If you are using recovered or surplus timber then don't be particularly fussy about the measurements - the birds won't be. Internally, dimensions of 3.5 inch by 3.5 inch by 6 inch should be about the minimum.
Begin assembly by nailing the back to the sides, keeping the bottom edges level with each other, as shown above. Then nail on the front in a similar manner.
Cut the base to size so that it fits inside the bottom as shown by the dotted lines in the diagram above. Fix the base in position by nailing through the sides, back and front.
Put the lid in position and nail it to the sides.
Position the rubber/plastic to form a seal. Nail or staple the rubber/plastic to the back and to the lid. I have found that gaffer tape or duct tape also works well as a seal. Nails or staples still need to be used since the adhesive will not grip the rough timber very effectively.
Position the nest box so that the hole is not facing south – if the sun shines directly onto the nestlings, they may die from overheating. Any other direction is acceptable but if the box is placed in an exposed position, sheltering the hole from the prevailing wind and rain, is a good idea.
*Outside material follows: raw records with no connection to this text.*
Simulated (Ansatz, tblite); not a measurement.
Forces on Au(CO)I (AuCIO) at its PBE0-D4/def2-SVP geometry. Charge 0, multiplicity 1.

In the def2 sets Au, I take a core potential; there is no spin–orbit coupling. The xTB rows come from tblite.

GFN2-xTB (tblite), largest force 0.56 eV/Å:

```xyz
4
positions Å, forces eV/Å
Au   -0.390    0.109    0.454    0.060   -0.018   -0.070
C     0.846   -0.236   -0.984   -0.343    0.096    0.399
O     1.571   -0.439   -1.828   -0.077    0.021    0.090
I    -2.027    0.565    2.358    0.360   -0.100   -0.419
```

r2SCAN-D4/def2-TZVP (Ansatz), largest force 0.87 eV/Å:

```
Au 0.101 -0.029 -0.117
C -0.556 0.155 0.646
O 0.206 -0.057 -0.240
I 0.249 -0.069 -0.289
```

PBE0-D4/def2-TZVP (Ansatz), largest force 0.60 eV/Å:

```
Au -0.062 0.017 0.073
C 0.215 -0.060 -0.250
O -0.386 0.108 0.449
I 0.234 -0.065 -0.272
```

Fix the box securely using wire or screws through hole(s) drilled in the back above the seal. Mount the nest box 1½ – 2 m (5 – 7 ft) high. Make sure that predators will not have easy access.
Some of the birds attracted to nest boxes are very territorial. Avoid positioning boxes close together.
New boxes can be fitted at any time of the year and may be used for overnight roosting during the winter. Clean out your nest boxes in February, removing any old nesting materials. The outside of your nest boxes may be painted but leave the inside untreated.